Chapter 28- Business finance Flashcards
Why would a business require finance?
1- Start-up capital
2- Working capital
3- Expansion
4- Research
What is the difference between capital expenditure and revenue expenditure?
Capital expenditure is money spent on an asset that would last more than 1 year.
Revenue expenditure is money spent on day to day expenses.
How much working capital is needed?
- Not enough working capital would make the business illiquid.
- Too much working capital is a disadvantage (opportunity cost of money being tied up in inventories or kept in bank)
- So it depends on the working capital cycle. The longer the time between buying materials and getting payments, the more working capital will be needed.
Difference between liquidity and liquidation?
Liquidity is the ability of the firm to pay it’s short term debts.
Liquidation is when a firm ceases trading and sells all its assets to pay it’s debts.
What are the internal sources of finance?
- Retained profits
- Selling an asset
- Reductions in working capital
- Owner’s savings
Advantages of internal sources of finance?
No finance costs.
No debts increased.
No ownership lost.
Disadvantages of internal sources of finance?
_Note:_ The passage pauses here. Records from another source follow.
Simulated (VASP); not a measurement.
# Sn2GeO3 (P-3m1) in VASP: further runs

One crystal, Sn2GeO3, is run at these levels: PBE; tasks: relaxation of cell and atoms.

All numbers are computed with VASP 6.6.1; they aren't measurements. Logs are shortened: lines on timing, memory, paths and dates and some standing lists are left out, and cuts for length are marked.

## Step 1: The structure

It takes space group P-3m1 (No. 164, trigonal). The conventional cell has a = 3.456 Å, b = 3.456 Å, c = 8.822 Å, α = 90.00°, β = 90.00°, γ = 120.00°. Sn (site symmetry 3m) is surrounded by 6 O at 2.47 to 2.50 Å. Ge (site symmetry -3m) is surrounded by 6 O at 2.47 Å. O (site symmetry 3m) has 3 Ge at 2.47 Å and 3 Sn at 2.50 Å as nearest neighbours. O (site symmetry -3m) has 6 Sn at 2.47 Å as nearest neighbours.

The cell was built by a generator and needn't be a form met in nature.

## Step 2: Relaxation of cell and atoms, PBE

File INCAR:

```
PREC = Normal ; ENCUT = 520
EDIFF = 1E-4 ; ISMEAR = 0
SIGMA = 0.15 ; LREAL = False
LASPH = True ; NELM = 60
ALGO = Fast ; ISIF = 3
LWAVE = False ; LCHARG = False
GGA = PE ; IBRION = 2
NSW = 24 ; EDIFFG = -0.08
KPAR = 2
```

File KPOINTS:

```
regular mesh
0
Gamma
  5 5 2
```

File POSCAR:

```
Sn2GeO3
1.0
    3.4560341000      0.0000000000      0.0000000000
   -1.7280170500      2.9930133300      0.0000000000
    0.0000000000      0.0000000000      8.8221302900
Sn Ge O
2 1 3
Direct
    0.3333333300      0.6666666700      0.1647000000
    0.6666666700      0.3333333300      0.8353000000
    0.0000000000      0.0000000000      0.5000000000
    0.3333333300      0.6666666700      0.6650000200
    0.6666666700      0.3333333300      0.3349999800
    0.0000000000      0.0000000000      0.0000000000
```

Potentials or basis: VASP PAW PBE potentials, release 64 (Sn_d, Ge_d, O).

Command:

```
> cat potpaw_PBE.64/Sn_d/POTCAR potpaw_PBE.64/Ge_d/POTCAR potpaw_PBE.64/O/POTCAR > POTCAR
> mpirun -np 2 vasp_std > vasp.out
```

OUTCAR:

- Not available for all businesses (new or lossmaking businesses)
- It can slow down business growth.
What are the three types of external finance?
Short term (less than 1 year) Medium term (2-4 years) Long term (more than 5 years)
What is bank overdraft?
When bank agrees to let you borrow money up to an agreed limit when required.
+It is flexible
-interest rates are high.
-bank can “call in” the overdraft and demand payment.
What is debt factoring?
When you sell your claims over trade receivables to a debt factor (third party) for immediate cash.
Only a proportion of the debt will be paid.
What is trade credit?
When you delay payments to suppliers to obtain finance. discounts or relationships with suppliers may be lost.
What is hire purchase?
When a firm purchases an asset and agrees to pay back in installments. The asset belongs to the firm.
+This avoids making a large initial cash payment.
-it is expensive
What is leasing?
When a firm rents out an asset. The asset belongs to the leasing company.
+firm doesn’t need to purchase
+leasing company will repair and update the equipment.
-it is expensive.
What are long term bank loans?
Loans that dont have to be paid for atleast one year.
- interest rates are high
- collateral (security)
What are long term bonds or debentures?
Bonds issued by companies to raise debt finance. mostly they have a fixed rate of interest. They are usually not secured.